My Father Worked at This Shop
My father Ron Burchell worked at the shop seen in this photograph. The Burchell family had lived in the village for generations. The owner of the shop was Edward Grinstead and his wife Millie who was my godmother. We lived at the thatched Old Cottage behind the hedge on the left. My dad had been a shop boy here before he joined the RAF in the 1920s. When he left the RAF in 1946 he worked there again. The stores sold a wide range of food and hardware, and was also a Post Office. Sugar and rice etc would be weighed out and wrapped up in 'sugar paper' often in a deep pink or purple colour. Just after the war we had to take our coupons to the shop and the amount needed were cut out of our ration book with a big pair of scissors kept on a string by the till and the fearsome bacon slicer.
The shop was the hub of the various social groups of the village - folk dance group, Women's Institute and the Flower and Produce show. Notices about what was going on were hung on the door, with items for sale, etc.

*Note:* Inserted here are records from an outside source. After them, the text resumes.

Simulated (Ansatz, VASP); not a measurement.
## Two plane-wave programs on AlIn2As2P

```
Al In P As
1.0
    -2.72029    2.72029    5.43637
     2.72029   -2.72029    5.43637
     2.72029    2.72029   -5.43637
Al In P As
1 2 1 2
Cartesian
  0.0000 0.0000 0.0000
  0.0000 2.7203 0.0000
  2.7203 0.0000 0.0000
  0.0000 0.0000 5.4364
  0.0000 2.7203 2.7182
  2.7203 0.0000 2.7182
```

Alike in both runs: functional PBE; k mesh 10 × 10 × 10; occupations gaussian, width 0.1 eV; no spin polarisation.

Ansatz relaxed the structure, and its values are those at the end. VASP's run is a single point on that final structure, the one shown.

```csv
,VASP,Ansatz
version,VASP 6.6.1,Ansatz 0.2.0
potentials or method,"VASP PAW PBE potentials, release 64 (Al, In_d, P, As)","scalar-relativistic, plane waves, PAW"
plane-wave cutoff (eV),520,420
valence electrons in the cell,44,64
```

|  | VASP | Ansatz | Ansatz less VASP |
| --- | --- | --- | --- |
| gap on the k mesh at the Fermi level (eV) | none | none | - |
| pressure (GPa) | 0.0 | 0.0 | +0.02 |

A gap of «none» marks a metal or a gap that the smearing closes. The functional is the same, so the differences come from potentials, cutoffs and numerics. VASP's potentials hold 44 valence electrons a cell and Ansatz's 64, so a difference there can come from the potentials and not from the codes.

On the front of the shop were a series of stone gargoyles, through which rain water ran on wet days. People said they came from Arundel Castle, but I don't know if that's true. Next to the shop on the right was Bury House, which had been built by John Galsworthy, the author of the Forsyte Saga. He lived there for many years, but by the time I was a child in the late 1940s and early 1950s Bury House was an Old People's Home.
I went to the village school over the main road towards Bignor. There were about 30 children in two classes there, taught by Miss Gregory and Mrs. Holdrup.
I left Bury to live in Pulborough about the time this photograph was taken, but Bury is still very dear to me.